Bill Fine, president of Artnet online art resource and database, was also among the meagre stream of visitors to the controversial show that features 25 works on metal, canvas and Japanese Yupo paper.
“The artworks pulsate with colour, deep reds, ultramarine blues, and gold leaf… Most seem allegorical, steeped in mythology, symbolism, and personal history. Snakes twirl their bodies around totems,” according to Artnet News.
After 15 November, the exhibit will move to the Berges’ gallery in Berlin. “One of the things that I never anticipated was the political irrationality that people can have,” Weighing in on the controversy that Hunter Biden’s art show has been steeped in, Berges was cited by the outlet as saying:
“There are the blind, predetermined judgements, not just of Hunter, but of myself. If people objectively look at his work, it’s great work. And the majority of people they come in and they’re like, ‘Wow, I didn’t expect this!’”

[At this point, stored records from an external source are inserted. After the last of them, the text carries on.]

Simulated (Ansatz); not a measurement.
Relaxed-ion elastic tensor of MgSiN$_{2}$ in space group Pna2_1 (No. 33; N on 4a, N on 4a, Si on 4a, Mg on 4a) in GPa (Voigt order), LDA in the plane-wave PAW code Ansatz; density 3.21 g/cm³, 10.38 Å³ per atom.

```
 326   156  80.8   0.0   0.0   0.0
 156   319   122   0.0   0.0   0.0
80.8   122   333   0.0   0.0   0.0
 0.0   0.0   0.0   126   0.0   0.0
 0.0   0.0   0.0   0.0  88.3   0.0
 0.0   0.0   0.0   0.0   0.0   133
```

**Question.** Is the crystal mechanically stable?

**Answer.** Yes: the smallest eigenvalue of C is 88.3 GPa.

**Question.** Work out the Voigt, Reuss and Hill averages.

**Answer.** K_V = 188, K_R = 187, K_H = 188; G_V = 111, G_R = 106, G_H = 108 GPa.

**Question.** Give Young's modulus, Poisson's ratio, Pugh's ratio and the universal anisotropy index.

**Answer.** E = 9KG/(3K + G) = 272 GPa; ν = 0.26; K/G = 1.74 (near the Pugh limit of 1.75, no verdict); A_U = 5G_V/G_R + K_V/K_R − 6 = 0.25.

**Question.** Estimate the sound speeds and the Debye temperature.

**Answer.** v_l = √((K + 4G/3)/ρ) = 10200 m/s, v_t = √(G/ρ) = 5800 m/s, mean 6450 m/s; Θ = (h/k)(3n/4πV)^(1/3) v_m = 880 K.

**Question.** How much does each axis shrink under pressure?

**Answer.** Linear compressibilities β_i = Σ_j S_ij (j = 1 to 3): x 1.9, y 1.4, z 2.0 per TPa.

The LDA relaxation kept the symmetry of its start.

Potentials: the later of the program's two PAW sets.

The pricey debut artwork produced by the President’s second son, who never had any artistic background and was at a loss to secure a gallery to exhibit his works before 2020, has raised red flags for many critics. Hunter Biden’s name has been steeped in controversy throughout late 2020 as the November presidential elections pitted his father, former Vice-President Joe Biden against Donald Trump, who was seeking reelection.
The New York Post had published an exposé on the alleged unethical and potentially illegal influence peddling involving Joe Biden after damning emails were taken from a laptop supposedly abandoned by Hunter Biden at a Delaware repair shop.
The documents suggested that then-Vice President Biden met Vadym Pozharskyi, an executive from the Ukrainian gas firm Burisma, less than a year before Ukraine’s then-General Prosecutor Viktor Shokin was fired at the US VP’s request. Another batch of emails ostensibly threw light on an unspecified business venture with a Chinese firm and allocation of “20 [percent] for H[unter]” and “10 percent” for “the big guy,” with Hunter Biden’s former business associate Tony Bobulinski quoted by the media as saying the “big guy” referred to Joe Biden.
To compound matters, Hunter Biden faced a probe into his taxes by the Justice Department, launched as far back as 2018 and connected to suspicious foreign transactions. However, the Biden scandal was swept under the rug with the help of the media and Silicon Valley giants. Social media companies moved to restrict access to the “laptop from hell” story, while former US intelligence officials dismissed it as likely “Russian disinformation.”
At the start of his administration, newly-elected Democratic POTUS Joe Biden vowed to avoid any perception of a conflict of interest. The Democrats had lobbed a barrage of accusations against his predecessor, former President Donald Trump, whose daughter and son-in-law, Ivanka Trump and Jared Kushner, held White House adviser jobs.
“We’re going to run this like the Obama-Biden administration. No one in our family and extended family is going to be involved in any government undertaking or foreign policy,” Biden told People magazine at the start of his tenure.
News of Hunter Biden’s burgeoning art career, complete with reports of price tags as high as $500,000 generated concernsthat people seeking to ingratiate themselves with the POTUS would be prepared to overpay for his son’s art.
In July, the First Son was quoted by the “Nota Bene: This Week in the Art World” podcast as saying he never set the prices.
“Look, man, I never set my prices — what my art was going to cost, what it costs or how much it would be priced at. I would be amazed, you know, if my art had sold at, um, you know, for $10,” he said.
The Post earlier revealed that Hunter Biden had already sold five paintings at $75,000 each – a fact that Georges Berges denied. Earlier in October, the White House insisted it had an infallible plan to prevent influence-peddling that required Berges to keep the identities of buyers of Hunter Biden’s artwork secret from the WH. However, critics denounced the plan as flawed because buyers’ names would surely be leaked publicly.